“Satan is Our Only Hope:” Jennifer’s Body and Making Women's Sexuality A True Monster

The week of Halloween has finally arrived! But since our definition of the Halloween Season starts September first, (when the weather drops below 65 degrees and a leaf somewhere gets just the slightest tinge of not-green), Remy and I got together a few weeks ago to rewatch the 2009 movie Jennifer’s Body for more reasons than just the wonderful soundtrack. One of those reasons is because it is a masterpiece cobbled together with themes such as sexuality, feminine rage, and friendships that develop into lust. 

In case you happened to somehow miss the movie that is quickly becoming a cult classic, allow me to recap (spoilers abound, proceed with caution): 

To begin, Diablo Cody, the amazing human being who also brought us Juno and, most recently, Lisa Frankenstein, wrote this raunchy, gory rollercoaster ride that shaped some of my formative years. The movie opens with our leading lady Needy already in isolation, living life in some sort of institutionalized setting. This delightfully quirky protagonist is played by Amanda Seyfried- already well known to the audience of the early 2000s (“she once asked me how to spell orange”). Needy talks us through her existence in the same way that Nick Carroway talks us through his experience living next to Jay Gatsby—with a sort of detachment that can only come when someone has hardened from the inside out. Once we get into the story—a glorified flashback—it soon becomes apparent why. 

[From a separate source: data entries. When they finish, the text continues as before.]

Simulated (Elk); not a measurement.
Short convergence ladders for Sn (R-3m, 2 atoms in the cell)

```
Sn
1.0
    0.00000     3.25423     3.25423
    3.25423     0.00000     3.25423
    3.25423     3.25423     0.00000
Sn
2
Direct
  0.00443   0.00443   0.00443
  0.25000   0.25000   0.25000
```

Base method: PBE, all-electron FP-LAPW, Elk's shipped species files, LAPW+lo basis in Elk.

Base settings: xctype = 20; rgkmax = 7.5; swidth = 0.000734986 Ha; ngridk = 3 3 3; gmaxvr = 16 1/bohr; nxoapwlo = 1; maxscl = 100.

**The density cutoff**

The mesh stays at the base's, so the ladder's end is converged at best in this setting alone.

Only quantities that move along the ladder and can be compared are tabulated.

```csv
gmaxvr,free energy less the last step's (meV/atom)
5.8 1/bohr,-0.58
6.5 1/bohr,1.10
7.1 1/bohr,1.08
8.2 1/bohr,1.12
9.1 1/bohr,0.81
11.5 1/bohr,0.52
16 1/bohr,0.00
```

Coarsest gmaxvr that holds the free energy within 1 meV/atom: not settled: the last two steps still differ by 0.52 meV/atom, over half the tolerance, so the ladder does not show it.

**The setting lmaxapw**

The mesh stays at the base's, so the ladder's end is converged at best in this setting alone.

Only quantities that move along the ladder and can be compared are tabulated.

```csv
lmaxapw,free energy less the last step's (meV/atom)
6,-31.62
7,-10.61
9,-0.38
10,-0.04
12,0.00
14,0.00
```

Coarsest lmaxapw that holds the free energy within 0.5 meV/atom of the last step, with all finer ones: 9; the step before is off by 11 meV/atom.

Her name is Jennifer, played by Meghan Fox way before MGK met her, and she is every mean girl you ever met: perfect hair, makeup looking like it’s straight off of a magazine page. She talks in pop culture references, uses words that shouldn’t make sense, and, somehow, they make sense coming from her. She’s also Needy’s best friend, and at first glance, it doesn’t make sense as to why. Needy wears big glasses (much like the kind I wear every day). Her hair is frizzy and haloed around her head. Her clothes aren’t the most in style. She fades into the background while Jennifer shines. Needy is spending time with her boyfriend (nice guy Chip with a tragically terrible haircut), but has to cut it short to spend time with Jennifer, because Jennifer all but commanded it. Chip is disappointed, annoyed. But Needy doesn’t seem to notice. Or if she does, she doesn’t care. Jennifer beckoned, and her priorities are clear. In the small town of Devil’s Hole (yes, someone named the town in their queer-coded horror movie about a succubus Devil’s hole), there isn’t much to do, but when Jennifer finds something, Needy can’t say no.   

There’s a band she wants to see at the local bar. She thinks the lead singer is salty (that was a good thing in 2009). And she needs Needy to be her wingwoman. So without question, Needy bails on Chip, dresses the way Jennifer tells her to, and heads out to the bar.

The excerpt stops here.